This is an unofficial snapshot of the ISO/IEC JTC1 SC22 WG21 Core Issues List revision 116a. See http://www.open-std.org/jtc1/sc22/wg21/ for the official list.
2024-12-19
According to 5.3.1 [lex.charset] paragraph 2,
The character designated by the universal-character-name \UNNNNNNNN is that character whose character short name in ISO/IEC 10646 is NNNNNNNN; the character designated by the universal-character-name \uNNNN is that character whose character short name in ISO/IEC 10646 is 0000NNNN. If the hexadecimal value for a universal-character-name corresponds to a surrogate code point (in the range 0xD800-0xDFFF, inclusive), the program is ill-formed. Additionally, if the hexadecimal value for a universal-character-name outside the c-char-sequence, s-char-sequence, or r-char-sequence of a character or string literal corresponds to a control character (in either of the ranges 0x00-0x1F or 0x7F-0x9F, both inclusive) or to a character in the basic source character set, the program is ill-formed.
It is not specified what should happen if the hexadecimal value does not designate a Unicode code point: is that undefined behavior or does it make the program ill-formed?
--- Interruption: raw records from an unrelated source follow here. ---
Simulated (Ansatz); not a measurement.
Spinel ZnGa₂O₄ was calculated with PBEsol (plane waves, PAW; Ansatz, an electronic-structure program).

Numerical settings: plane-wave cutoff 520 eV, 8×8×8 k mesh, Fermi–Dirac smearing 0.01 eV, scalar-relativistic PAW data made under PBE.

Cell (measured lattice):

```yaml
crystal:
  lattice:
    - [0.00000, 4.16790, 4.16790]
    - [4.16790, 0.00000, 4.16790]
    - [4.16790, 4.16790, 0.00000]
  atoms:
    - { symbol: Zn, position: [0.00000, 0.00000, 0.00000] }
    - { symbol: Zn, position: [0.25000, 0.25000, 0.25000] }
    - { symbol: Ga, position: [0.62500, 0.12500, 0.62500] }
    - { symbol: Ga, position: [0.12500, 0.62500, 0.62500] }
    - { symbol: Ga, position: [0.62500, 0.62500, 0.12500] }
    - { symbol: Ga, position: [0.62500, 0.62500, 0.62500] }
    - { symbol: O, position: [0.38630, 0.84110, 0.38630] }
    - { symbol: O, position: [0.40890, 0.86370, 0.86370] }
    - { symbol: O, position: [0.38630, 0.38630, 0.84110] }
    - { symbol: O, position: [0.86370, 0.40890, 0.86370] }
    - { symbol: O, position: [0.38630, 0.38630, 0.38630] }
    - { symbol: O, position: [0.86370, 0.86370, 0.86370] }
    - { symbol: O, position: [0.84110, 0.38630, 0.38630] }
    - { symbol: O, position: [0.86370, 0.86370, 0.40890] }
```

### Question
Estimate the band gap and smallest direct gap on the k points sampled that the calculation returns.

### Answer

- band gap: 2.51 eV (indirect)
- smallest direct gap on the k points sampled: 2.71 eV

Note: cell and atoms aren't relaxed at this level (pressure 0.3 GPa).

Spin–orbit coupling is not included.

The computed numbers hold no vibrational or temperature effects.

As an aside, a note should be added explaining why these requirements apply to to an r-char-sequence when, as the footnote at the end of the paragraph explains,
A sequence of characters resembling a universal-character-name in an r-char-sequence (5.13.5 [lex.string]) does not form a universal-character-name.
Additional note, February, 2021:
This issue was resolved editorially in N4842.